Kentucky women beat Gonzaga 79-62 to reach Elite 8By JIMMY GOLEN, AP Sports Writer Sunday, Mar 25, 2012
It just needed a quick strike from long range.
Keyla Snowden made five 3-pointers, coming back off the bench to hit a pair that squelched Gonzaga’s last charge on Sunday as Kentucky won 79-62 to advance to the Kingston Regional final of the women’s NCAA tournament.
“Keyla has been playing with a sense of purpose that you like to see a senior playing with,” Wildcats coach Matthew Mitchell said. “She’s a really talented shooter, but she has been competing at both ends of the floor like a person on a mission who wants to get to the Final Four.”
Snowden scored 17 points, going 5 of 9 from 3-point range, and Samarie Walker scored 16 with 12 rebounds for No. 2 seed Kentucky, which plays top-seeded Connecticut on Tuesday for a spot in the Final Four in Denver. UConn beat Penn State 77-59 earlier in the day.

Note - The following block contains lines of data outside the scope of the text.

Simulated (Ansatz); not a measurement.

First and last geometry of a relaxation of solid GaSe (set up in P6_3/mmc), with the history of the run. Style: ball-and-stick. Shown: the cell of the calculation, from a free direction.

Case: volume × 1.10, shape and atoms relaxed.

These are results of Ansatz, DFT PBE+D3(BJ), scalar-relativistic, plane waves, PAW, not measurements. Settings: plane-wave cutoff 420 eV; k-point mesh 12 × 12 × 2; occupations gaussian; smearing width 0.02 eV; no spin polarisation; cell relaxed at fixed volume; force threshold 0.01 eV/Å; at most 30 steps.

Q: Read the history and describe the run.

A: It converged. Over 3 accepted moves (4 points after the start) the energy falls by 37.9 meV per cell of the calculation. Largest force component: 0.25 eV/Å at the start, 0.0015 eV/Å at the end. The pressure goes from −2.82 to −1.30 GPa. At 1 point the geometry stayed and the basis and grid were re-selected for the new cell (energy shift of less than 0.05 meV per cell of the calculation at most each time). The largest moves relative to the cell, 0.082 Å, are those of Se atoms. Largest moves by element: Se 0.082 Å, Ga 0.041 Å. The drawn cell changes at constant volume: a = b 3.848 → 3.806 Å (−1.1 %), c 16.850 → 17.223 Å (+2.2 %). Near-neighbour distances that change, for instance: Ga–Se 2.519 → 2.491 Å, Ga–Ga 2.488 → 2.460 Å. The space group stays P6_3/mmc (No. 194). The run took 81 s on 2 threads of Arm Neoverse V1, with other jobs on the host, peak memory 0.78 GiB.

It’s the second trip to the regional finals for Kentucky (28-6) in three years.
“I was just glad that I could be the spark for my team,” said Snowden, who was 2 for 8 from the floor in the first half after going 1 for 6 from 3-point range in the second round against Wisconsin-Green Bay. “Just seeing one fall, I knew that the rest would.”
Kayla Standish had 25 points, Kelly Bowen scored 11 with nine rebounds and Katelan Redmon had 10 and seven for No. 11 seed Gonzaga (28-6). The Bulldogs had beaten Rutgers and Miami to reach the round of 16 for the third consecutive year.
“I’m proud of this basketball team,” Gonzaga coach Kelly Graves said. “Before the season we didn’t know who we were or what we’d be. We’re pretty good.”
Snowden hit a 3-pointer to give the Wildcats a 58-37 lead with 14 minutes to play. But on Kentucky’s next possession she turned over the ball, and Mitchell worried that the energy she was expending on defense might be hurting her at the other end.
Snowden went to the bench, and she rested for most of the next 4 minutes as the Bulldogs scored 14 out of 15 points to cut the deficit to eight.
Graves reminded his team that Kentucky blew a 17-point lead in the second round against Green Bay.
“We brought that up. We used anything we could to motivate us,” Graves said. “We just wanted to cut into, cut into, cut into it. We had the chance down eight at the free throw line and we unfortunately didn’t convert those. We got a stop, then we had another chance to cut it to six and it didn’t happen. … We just came up short.”
Three times Gonzaga had the ball with a chance to further trim the deficit and couldn’t do so. And when Snowden came back into the game, she was ready.
One 3-pointer made it an 11-point game. Another extended the lead to 14. She added a 2-pointer with 3:09 left to give the Wildcats a 19-point lead, and by that time it was over.
“It was a tough run to absorb,” Mitchell said. “I was prepared to go the distance. I was prepared to grind it out and win by one if we had to. I thought we were OK. It wasn’t the greatest; I wish we hadn’t lost the lead. But it all worked out.”
What had been a decent crowd for the early game between local favorite Connecticut and Penn State dwindled to just a few hundred when Kentucky took a 43-28 lead into the half. And just a few hundred fans remained when the Wildcats band played “My Old Kentucky Home” after the final buzzer.
Kentucky led the entire game to move within one win of placing both its men’s and women’s teams in the Final Four. A’dia Mathies, the Southeastern Conference Player of the Year, went 3 for 4 from 3-point range and added seven assists. Kastine Evans grabbed 10 rebounds for the Wildcats and Bria Goss had 10 points.
The Zags’ trip to Rhode Island won’t go to waste: The players—none of whom had ever been to the state—said they planned to dip their toes in the Atlantic Ocean before heading home.